Since 1982, the Internal Revenue Code (the "Code") has required that participant loans be taxed as a "deemed" distribution unless the loan meets certain requirements. These include, among others, the requirements that the loans must (1) be repaid in substantially equal installments at least quarterly and (2) have a term of no more than five years (except where the loan is to be used to acquire any dwelling unit which is to be used as the borrower’s principal residence, in which case, a longer period is permissible).

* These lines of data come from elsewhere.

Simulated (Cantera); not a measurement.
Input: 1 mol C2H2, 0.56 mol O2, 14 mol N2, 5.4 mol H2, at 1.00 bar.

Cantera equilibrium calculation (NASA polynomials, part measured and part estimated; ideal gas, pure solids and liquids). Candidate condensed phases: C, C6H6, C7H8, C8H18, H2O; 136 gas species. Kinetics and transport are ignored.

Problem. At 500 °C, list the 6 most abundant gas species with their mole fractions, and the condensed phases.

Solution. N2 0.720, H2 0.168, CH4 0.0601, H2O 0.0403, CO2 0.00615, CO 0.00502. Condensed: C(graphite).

While there are a number of requirements which must be met to avoid treatment as a deemed distribution, there is nothing in the Code which addresses whether and when a loan in default must be treated as a "deemed" distribution. Nor is there anything in the Code addressing how to deal with an outstanding loan which is treated as a deemed distribution. Some of these issues were initially addressed in proposed regulations issued in 1995. This proposal addresses, among other things, the following issues:

(a) Treatment of Defaulted Loan as a Taxable Distribution – The 1995 proposal provides that if a borrower fails to pay timely any loan installment (taking into account any permissible "grace period"), the loan is to be treated as a deemed distribution. The IRS also allows a fairly lengthy grace period to be used, as the regulations provide that such period could extend to the last day of the quarter following the calendar quarter in which the missed installment payment was due.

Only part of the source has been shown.